Giovanni BALDUCCI
(Florence 1560 - Naples After 1631)
Christ Giving the Keys of the Kingdom of Heaven to Saint Peter (Traditio Clavium)
Inscribed de Bornardino Poscoli fiorontinio and collect Ja. Thornhill Eques. & Pict. at the bottom.
Inscribed MC and numbered No.55 on the verso of the backing sheet.
Further inscribed AD 1301-1350 Stefano il Fiorentino / Disciple of Giotto and Rugby School Art Museum / e dono Matt: H: Bloxam on the 19th century mount.
174 x 310 mm. (6 7/8 x 12 1/4 in.) at greatest dimensions.

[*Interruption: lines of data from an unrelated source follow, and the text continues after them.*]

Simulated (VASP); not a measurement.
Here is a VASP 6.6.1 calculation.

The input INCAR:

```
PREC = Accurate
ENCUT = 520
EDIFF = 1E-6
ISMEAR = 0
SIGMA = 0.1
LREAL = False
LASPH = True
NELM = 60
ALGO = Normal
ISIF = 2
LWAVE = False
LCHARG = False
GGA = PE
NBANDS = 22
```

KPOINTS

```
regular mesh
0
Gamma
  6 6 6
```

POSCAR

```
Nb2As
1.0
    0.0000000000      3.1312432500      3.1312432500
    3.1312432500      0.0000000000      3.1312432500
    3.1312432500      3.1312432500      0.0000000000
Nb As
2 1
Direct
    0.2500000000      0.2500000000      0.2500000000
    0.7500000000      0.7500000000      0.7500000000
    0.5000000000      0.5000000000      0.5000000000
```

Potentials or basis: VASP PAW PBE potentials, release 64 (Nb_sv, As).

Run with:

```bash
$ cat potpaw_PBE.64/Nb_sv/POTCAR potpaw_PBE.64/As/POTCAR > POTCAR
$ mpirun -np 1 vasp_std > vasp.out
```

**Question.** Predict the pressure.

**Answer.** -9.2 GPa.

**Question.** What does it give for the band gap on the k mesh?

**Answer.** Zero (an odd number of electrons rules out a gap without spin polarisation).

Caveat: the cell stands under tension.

The pose of Christ in this drawing is also close to that in an earlier fresco of The Appearance of Christ to the Apostles, painted by Balducci between 1586 and 1590 for the church of the Gesù Pellegrino (also known as the Oratorio dei Pretoni) in Florence. Among stylistically comparable drawings by the artist is a Birth of the Virgin in the Albertina in Vienna and a Last Supper in the Thrivent Financial Collection of Religious Art in Minneapolis, Minnesota.
As noted by the inscription at the bottom of the present sheet, the first recorded owner of this drawing was the English history painter Sir James Thornhill (1675-1734), who attributed it to the Florentine artist Bernardino Poccetti (1548-1612). The drawing later belonged to the antiquary and architectural historian Matthew Holbeche Bloxam (1805-1888), of Rugby in Warwickshire. Like his father before him, Bloxam had studied at Rugby School, of which he remained a devoted supporter throughout his life. When the school’s Art Museum opened in 1879, he began donating individual drawings from his collection to the museum on a yearly basis, often on his birthday.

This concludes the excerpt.